I decided to take a short trip to Dartmoor to visit Wistmans Woods and Nuns Cross Farm. Both these sites are near to Princetown and offer great opportunities for the Photographer

Wistmans Woods: Fuji XT2 10-24 F4 ISO 200Wistmans Woods: Fuji XT2 10-24 F4 ISO 200

Nestled on the eastern slopes of the West Dart river stands a wood of dwarf oak trees. Once you walk into the tangled web of trees you are transported into a mystical world of moss carpeted boulders, lichens of all descript, finger like oak branches, all engulfed in a wonderful smell of earth and age. Tales of Druids, ghosts and  supernatural creatures abound, some dating back to the long lost ages before man could write.  Locals will never venture near to the woods once  the sun begins it slow descent over the nearby granite outcrops.

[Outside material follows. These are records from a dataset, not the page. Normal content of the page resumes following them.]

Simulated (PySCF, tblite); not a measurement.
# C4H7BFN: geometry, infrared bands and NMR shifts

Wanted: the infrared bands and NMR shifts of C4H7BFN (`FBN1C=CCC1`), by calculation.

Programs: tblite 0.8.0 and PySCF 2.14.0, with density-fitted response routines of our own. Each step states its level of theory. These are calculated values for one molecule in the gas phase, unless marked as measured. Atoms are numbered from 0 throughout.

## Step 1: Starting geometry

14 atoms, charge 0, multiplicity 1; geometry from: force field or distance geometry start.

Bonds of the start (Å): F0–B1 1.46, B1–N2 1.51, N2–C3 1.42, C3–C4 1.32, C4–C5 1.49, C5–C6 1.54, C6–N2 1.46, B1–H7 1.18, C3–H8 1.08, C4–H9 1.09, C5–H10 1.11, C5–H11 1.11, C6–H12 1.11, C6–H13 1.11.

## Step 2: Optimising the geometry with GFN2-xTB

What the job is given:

My visit was early morning before the sunlight started to cast shadows in the woods. It is certainly an incredible place and I guess I wouldn't  want to stay the night there.

Wistmans Woods: Fuji XT2 10-24 F4 ISO200Wistmans Woods: Fuji XT2 10-24 F4 ISO200

Nuns Cross Farm
Later that morning I then dropped into Princetown and got some rather poor directions to find the abandoned Nuns Cross Farm. On my route to the farm I did come across a beautifully clear stream running through the boggy moors which prompted me to use a 6 stop ND filter to add some atmospheric motion blur to the water. I am pleased to say I managed to jump this stream with my backpack and tripod. 

Bubbling Stream acrros the moors: Fuji XT2 16-55 F2.8 ISO200 and 6 stop NISI ND filterBubbling Stream acrros the moors: Fuji XT2 16-55 F2.8 ISO200 and 6 stop NISI ND filter

The Nuns cross dates from at least 1240 when it was recorded in the 'Perambulation' of Dartmoor Forest by a small number of King Henry III's knights. Dartmoor Forest was a royal forest and hunting ground and the 'Perambulation' confirmed its boundaries. There is not a great deal of history about it or the farm but it seems to offer a unique thought provoking experience when you visit for the first time. 

As I parked up and made my way to the site (about a mile) a thick fog swept across the moors and it was soon very difficult to see anything. Fortunately I had a good phone signal and was able to use google maps to pinpoint the location of the cross and farm. As I had done my research I had a good idea of what the area looked like. The fog did add a certain atmosphere when photographing the farm and I was able to get the shots I wanted. 

Nuns Cross Farm: Fuji XT2, 16-55 F2.8 ISO 400Nuns Cross Farm: Fuji XT2, 16-55 F2.8 ISO 400

As the fog lifted the sun broke through and I was actually able to see across the moors. The scene did sort of remind me of "The Little House on the Prairie" 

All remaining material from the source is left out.